Tag Archives: Alan Marshall

Class Acts

THE HISTORY BOYS

Crescent Theatre, Birmingham, Sunday 8th September, 2013

 

Alan Bennett’s widely acclaimed play, examining approaches to and effects of education, is presented in this excellent production by Birmingham’s little gem of a theatre.  The house was full for this performance and I believe everyone went away happy and perhaps even edified a little.

The Headmaster of this fictional school is all too recognisable from life, fixated as he is by league tables and his obsession with being able to quantify everything.  He recruits Irwin, a supply teacher to help prepare a bunch of high fliers for their Oxbridge entrance exam.  Irwin’s methods are at odds with those of General Studies teacher, Hector, who sees education as enrichment for life rather than a means to jump over prescribed hurdles. The boys themselves come to appreciate the contrast in their deliveries, on their way to becoming rounded individuals and/or members of the academic elite.

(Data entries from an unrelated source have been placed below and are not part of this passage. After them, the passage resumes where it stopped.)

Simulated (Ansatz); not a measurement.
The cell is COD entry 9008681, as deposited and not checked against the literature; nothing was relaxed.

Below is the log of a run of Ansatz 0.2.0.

Bennett treats us to comedy high and low.  One scene, in schoolboy French, is particularly funny, as the boys enact a transaction in a brothel.  Other moments are more subtle; and among the humour there are also moments of pathos.  Of all the boys Michael Jenkins shines as sensitive, lovelorn Posner, in a detailed and layered performance.  Jenkins’s singing voice is a particular asset for this production.  This is a young man with a future in musical theatre or there is no justice in the world.   Other standouts are David Harvey as Scripps, whose narration is assured and philosophical.  I also liked Scott Richards’s Lockwood and Gwill Milton’s Timms.  Robert Dean grows into the cockiness of school stud Dakin but needs to be more at home in himself from the outset, and Dominic Thompson needs to slow down his delivery of Rudge’s punchlines at times in order to maximise their effect.

Alan Marshall is a wonderful Hector, warm and funny, he holds the audience in his thrall as much as his charges.  The fact that his approach to education (along with his groping of the boys on his motorcycle) is damaging to the young men is treated largely as an undercurrent, balanced against preparation for exams as too limiting a function of the education system.

As young Irwin, Mark Payne is equally good, dazzling in the classroom, nervous and out of his depth outside of lessons. Annie Harris gives solid support as Mrs Lintott, who gets the choicest words to shout out in the staff room, and Brian Wilson is suitably uptight as the results-driven Headmaster.

There are a few moments when the energy of some scenes seems to drop but for the most part, director Ian Robert Moule gets the tone just right.  Keith Harris’s multi-levelled set allows for swift and efficient transitions, accompanied by bursts of 80s hits to remind us we are looking back, just as the boys are looking back in their history classes.

Set in the 1980s, the play is still all too relevant today, considering we have a Minister for Education who seems to equate memory with achievement.  Sad to relate, only one point made seems to have been overridden: there are now female historians on the telly – Bennett did not foresee the advent of Mary Beard.